Upgrade plan, starting with codfw cluster. Feel free to edit as necessary to better reflect reality, lessons learned while performing initial beta cluster migration, etc.
25-27 May, after wmf.3 branch cut:
# Update warmers on current 1.7 cluster
# Record the output of `curl search.svc.codfw.wmnet/_cluster/settings` to be re-applied
# ~~Update plugins repository. Do not sync out to prod~~
# ~~Pull new plugins to beta cluster~~
# ~~Install elasticsearch 2.3.3 deb to beta cluster~~
# ~~Bring down beta cluster elasticsearch servers~~
# ~~Bring full cluster back up. All servers are master capable.~~
# Re-apply transient cluster settings recorded above
# ~~At this point we are running new elasticsearch on old CirrusSearch code. Ensure writes are still going through.~~
# ~~Merge es2.x branch to master (CirrusSearch, Elastica, and vendor). Merge individual patches for ApiFeatureUsage, Translate and GeoData. Push to gerrit and merge~~
# Manual testing. Ensure daily browser tests still pass.
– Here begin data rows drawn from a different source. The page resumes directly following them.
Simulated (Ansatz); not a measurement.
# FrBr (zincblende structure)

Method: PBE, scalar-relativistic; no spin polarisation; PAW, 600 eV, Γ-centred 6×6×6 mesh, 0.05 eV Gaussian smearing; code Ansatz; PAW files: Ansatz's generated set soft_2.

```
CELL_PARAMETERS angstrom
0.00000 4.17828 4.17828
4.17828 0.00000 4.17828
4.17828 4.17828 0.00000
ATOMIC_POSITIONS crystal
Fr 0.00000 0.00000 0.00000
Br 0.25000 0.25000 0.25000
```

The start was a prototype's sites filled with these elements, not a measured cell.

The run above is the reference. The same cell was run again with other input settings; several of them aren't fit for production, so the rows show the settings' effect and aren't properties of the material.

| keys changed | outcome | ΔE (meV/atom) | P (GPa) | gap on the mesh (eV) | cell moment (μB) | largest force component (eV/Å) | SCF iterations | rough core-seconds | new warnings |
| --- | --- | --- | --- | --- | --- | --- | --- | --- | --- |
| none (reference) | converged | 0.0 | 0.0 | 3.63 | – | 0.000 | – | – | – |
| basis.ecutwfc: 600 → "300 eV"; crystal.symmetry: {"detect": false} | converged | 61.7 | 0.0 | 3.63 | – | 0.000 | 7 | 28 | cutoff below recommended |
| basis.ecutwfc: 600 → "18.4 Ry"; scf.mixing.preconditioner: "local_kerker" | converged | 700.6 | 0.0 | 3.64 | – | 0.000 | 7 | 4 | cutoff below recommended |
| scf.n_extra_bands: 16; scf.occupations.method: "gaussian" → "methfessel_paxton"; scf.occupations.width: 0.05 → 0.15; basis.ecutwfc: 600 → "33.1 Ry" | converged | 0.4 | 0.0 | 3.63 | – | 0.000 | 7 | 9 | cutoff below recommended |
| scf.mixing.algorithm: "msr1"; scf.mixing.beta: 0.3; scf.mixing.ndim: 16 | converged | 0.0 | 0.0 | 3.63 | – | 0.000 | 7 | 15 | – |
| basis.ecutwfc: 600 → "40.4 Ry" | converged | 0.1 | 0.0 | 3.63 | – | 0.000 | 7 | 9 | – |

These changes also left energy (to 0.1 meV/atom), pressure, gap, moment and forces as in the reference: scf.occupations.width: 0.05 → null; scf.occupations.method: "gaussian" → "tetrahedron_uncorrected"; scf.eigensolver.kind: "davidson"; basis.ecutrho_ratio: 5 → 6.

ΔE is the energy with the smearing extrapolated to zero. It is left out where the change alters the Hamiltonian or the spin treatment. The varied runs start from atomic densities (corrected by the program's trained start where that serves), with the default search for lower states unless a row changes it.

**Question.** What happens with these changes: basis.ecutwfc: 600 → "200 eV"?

# TODO: Is it possible to do more testing with beta cluster this week?
Monday, May 30:
# ~~Prepare and merge patch disabling completion suggester index rebuilds~~ (not needed elastic version check will prevent the script from running)
# ~~Prepare mediawiki-config patch to send wmf.4 (expected to be cut May 31) search traffic to codfw cluster. ~~ https://gerrit.wikimedia.org/r/291257
# Swat out config patch sending wmf.4 searches to codfw with monday evening (SF) SWAT
# Pull plugins repository on terbium and sync out to all elasticsearch servers
## eqiad systems *must*not* be restarted after this has been done
# Copy ttmserver index from eqiad to codfw (16 to 20 min with adhoc bash script on terbium)
# Install elasticsearch 2.3.3 deb to all elasticsearch servers in codfw
# Bring full codfw cluster down
# Start all codfw master nodes
## Note that once a node has been started under 2.x we will no longer be able to restart that node as 1.7 without losing all the data.
# After a master has been decided bring up all codfw data nodes
# Ensure codfw cluster is green and that writes are draining from the job queue into the cluster
Tues:
* Test on testwiki after train rolls forward. Monitor logs to ensure everything seems sane
Wed:
* Be available during train rollout
* Like tues, but non-wikipedia sites
Thurs:
# Be available during train deploy for any potential issues.
# Verify via grafana that all search traffic is on codfw.
# Prepare and merge patch enabling completion suggester index rebuilds
Fri/Mon:
# Prepare mediawiki-config patch to remove wmf.4 hacks and point all search traffic back at eqiad
# Follow same process to upgrade eqiad cluster as was used for codfw
# Ensure eqiad cluster is green and that writes are draining from the job queue into the cluster
Alternative ideas rejected:
* Considered doing the upgrade outside the train, with a big "flip the switch" sending all traffic to codfw. Rejected as more dangerous than necessary.
Expected errors:
* If the 1.7 code is talking to a 2.x cluster (index updates), any exception such as the normal DocumentMissingException will cause an `Array to string conversion` notice. These are acceptable.